It is used, but in some sense it is the "strangest number". Sometimes it is chosen not to use it, or to reserve it to indicate error conditions. Those are just conventions that are sometimes used, there is nothing inherently preventing the normal use of the most negative integer. In many cases, a number won't be negated, and then this special property just does not come up.
This strange property of two's complement integers means that in some scenarios where it is customary to take an absolute value and calculate with non-negative numbers, it makes sense to instead take the negative absolute value (which negates positive inputs, rather than negative inputs) and calculate with non-positive numbers. That helps because the normal absolute value has the quirk that the most negative integer has no positive counterpart, but there is no such quirk for positive numbers so they can all be safely negated. This trick is not always applicable.

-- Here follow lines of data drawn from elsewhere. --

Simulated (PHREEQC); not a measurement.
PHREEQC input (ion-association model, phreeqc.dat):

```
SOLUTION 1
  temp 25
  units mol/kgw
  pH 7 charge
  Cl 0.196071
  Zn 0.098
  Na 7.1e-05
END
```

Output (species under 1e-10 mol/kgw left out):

-128 negating to itself is not always the wrong thing to happen. Despite the seemingly incorrect result, it is still the case (using the standard definition of addition) that x + (-x) = 0
for all values including -128, so it is algebraically sensible. It also interacts at least somewhat reasonably with taking the absolute value: while it is true that abs(x)
can yield a negative result this way (which is often undesirable), reinterpreting the result as an unsigned number of the same size makes the result correct, (unsigned 8 bit)abs(-128) = 128
.
The most negative integer is relatively frequently used in bit-manipulation code. Its arithmetic properties are less important there, making the number "less strange".